I recall one in particular - I wanted to take some photos of Independence Day fireworks. I did some reading on the subject and decided to use a rangefinder camera (no mirror shake, eh).

Got all set up - tripod, remote shutter release, some killer slide film (Velvia 50) and I was ready to rock and roll.

Saw some amazing fireworks and burned through maybe 4 rolls of 36-exposure Velvia.

Got the slides processed - they were all RED!

Turns out, I had been out taking landscapes earlier in the day with B&W film. Still had my dark red filter screwed on the lens. Rangefinders mean you don't notice it through the viewfinder; I thought the filter was a UV in the dark. Grrr!

Your turn...
 
I'm amazed nobody has replied yet. RFF is a very competent forum 🙂

I was in Japan, up in the mountains, and saw some amazing scenery. On several occasions we stopped the car so I could go out and photograph with my 1N (also using Velvia 50 incidentally). The scenery was quite breathtaking, snowy mountains with various types of trees that created a strong contrast against the snow, lit by the sun, with blue skies in every direction.

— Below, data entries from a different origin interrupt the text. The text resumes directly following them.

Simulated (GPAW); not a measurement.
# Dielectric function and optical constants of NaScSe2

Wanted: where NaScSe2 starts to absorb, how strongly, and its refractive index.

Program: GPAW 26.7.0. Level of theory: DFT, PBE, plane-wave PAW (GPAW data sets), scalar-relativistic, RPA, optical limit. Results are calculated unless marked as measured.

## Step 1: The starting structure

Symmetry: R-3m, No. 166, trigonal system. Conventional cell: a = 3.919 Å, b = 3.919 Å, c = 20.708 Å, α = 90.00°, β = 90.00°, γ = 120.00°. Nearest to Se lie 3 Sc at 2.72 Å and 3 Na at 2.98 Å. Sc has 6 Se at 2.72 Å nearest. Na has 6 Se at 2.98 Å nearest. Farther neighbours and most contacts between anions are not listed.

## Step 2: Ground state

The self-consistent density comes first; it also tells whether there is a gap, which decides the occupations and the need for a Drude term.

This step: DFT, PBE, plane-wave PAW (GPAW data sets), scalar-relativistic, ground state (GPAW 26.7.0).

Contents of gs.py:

On the way back to Tokyo I realised that I had had no film in the camera...
 
In 1976, armed with my first real camera (Canon TX) and having my first experience with the Rocky Mountains, spent the day climbing a rather remote peak with a few buddies. Took 36 amazing pictures that day, all on the leader of a roll of Kodachrome (misloaded the camera). The roll came back completely black, except the first inch and a half, which had all 36 exposures on it, and was quite clear.
 
Here's my story from few years ago.

Friday afternoon.
I came back home from work pretty tired but keen on going out for some shooting in my Neighbourhood.
I picked up my Polaroid 600SE and left the flat.
The very moment the door shut I realize I had the car key and not the key of the flat in my hand.
I called the “Schlüsseldienst “ actually locksmith in English but I had to look for the English word ;-) and paid 70 Euro to be able to get into my flat again after an hour waiting while chatting with my Neighbours.
I dropped the idea of going out again and checked my e-bay account: the START 66 TLR I put up for sale sold for 60 Euro, at least I cover part of the cost for the job.
I ended up with no picture and one camera less but as you know camera comes and goes.
 
I have a similar no film in the camera story... I was in Denver for a month--one day I got out for a few hours and felt like I was really on, I thought everything I was taking was going to be great. Sun went down--no film in the camera. I remember thinking the film advance felt a little too smooth. Funny thing is I remember most of those pictures that didn't actually record on film. I don't remember many of my other captures that I now have as negatives.
 
I must have been 12 years old at the time, and I'd recently discovered the joys of contact printing, closely followed by developing a film.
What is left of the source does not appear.